Over the past few days, the Pokémon GO community has been trying to piece together what they believe is a new security measure which hides rare Pokémon spawns from cheaters using third-party applications to assist them in Niantic’s popular mobile game.
While using tracking applications to hunt down rare Pokémon isn’t anything new, Niantic hasn’t directly cracked down on Pokémon GO players for using them, despite its announcement that the company considers their use to be cheating in an interview with Forbes last year. Many of the game’s hardcore players feel the opposite way, however, considering the use of mapping applications to be a fair and enjoyable way to build their collection of pocket monsters. But if Niantic’s latest security update have anything to say about it, that attitude may be changing over the next few weeks.
According to Pokémon GO Hub, Niantic’s latest server-side security measures appear to be targeting accounts used by third-party trackers and preventing them from seeing rare Pokémon spawns in the scanned area. Essentially, this means accounts that use trackers to pinpoint rare Pokémon cannot actually see them nearby, thus preventing players from gaining access to rare spawn locations when using the third-party track in tandem with their own Pokémon GO account.
This appears to be a temporary fix, as it only seems to target accounts which were previously detected and flagged as malicious by Niantic beforehand. Several tracking applications have already managed to defeat Niantic’s latest security update, though, creating fresh accounts to counteract the company’s flagging protocol used to enforce the latest security update.
Most Pokémon GO accounts hit by Niantic seem to be run by tracking websites and applications, although it looks like a few Pokémon GO players who occasionally use tracking apps have also been affected by the latest security measures. There are dozens of users who are claiming to have been falsely marked by Niantic’s new anti-cheat method, too, though we can’t confirm if they used a third-party tracking application alongside their Pokémon GO accounts.

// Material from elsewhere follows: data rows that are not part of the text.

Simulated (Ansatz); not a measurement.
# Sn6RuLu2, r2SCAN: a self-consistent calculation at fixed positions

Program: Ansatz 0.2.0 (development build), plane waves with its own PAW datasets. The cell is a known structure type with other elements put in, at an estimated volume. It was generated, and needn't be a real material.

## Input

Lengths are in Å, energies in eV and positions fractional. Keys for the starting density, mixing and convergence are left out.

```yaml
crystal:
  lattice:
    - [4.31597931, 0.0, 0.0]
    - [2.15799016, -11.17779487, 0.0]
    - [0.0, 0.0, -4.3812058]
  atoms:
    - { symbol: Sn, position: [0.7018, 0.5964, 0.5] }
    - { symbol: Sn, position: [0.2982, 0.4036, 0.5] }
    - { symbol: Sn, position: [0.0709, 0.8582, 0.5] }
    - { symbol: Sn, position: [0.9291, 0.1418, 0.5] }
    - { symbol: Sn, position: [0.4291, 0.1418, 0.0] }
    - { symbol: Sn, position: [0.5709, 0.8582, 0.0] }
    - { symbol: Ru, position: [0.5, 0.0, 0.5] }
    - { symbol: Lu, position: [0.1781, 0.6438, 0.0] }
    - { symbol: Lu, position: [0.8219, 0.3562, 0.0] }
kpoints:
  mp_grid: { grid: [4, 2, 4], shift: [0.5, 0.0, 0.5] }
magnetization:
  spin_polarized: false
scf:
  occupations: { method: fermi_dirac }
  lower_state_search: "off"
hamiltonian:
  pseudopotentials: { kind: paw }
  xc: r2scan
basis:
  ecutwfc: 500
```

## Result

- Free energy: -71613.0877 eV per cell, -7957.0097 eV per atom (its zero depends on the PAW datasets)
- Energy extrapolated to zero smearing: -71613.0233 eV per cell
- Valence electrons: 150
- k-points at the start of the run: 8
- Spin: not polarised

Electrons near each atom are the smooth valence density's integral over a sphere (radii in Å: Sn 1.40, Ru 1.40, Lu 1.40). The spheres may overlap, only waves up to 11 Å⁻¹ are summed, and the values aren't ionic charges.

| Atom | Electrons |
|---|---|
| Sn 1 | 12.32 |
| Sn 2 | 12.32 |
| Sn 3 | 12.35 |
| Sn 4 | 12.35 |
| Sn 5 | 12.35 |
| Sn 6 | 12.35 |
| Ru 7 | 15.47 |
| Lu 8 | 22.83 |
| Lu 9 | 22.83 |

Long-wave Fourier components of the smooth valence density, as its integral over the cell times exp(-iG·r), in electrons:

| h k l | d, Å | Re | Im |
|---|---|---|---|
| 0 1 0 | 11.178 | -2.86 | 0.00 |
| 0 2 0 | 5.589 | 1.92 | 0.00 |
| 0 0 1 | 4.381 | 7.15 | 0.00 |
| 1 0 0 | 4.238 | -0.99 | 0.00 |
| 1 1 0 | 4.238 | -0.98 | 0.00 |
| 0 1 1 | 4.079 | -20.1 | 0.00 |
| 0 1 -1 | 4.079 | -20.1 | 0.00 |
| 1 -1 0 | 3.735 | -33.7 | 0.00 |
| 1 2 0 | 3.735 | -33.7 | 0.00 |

At this point, Niantic has yet to officially confirm or deny that the company has deployed a new set of security measures for Pokémon GO. But with this report coming in from third-party applications and various members of the Pokémon GO community, it’s hard to deny that something is going on behind the scenes of the mobile game.
Honestly, it makes sense for Niantic to bump up security this month considering the game’s first legendary Pokémon may be practically around the corner — even though the company hasn’t ~officially~ confirmed that they’re coming.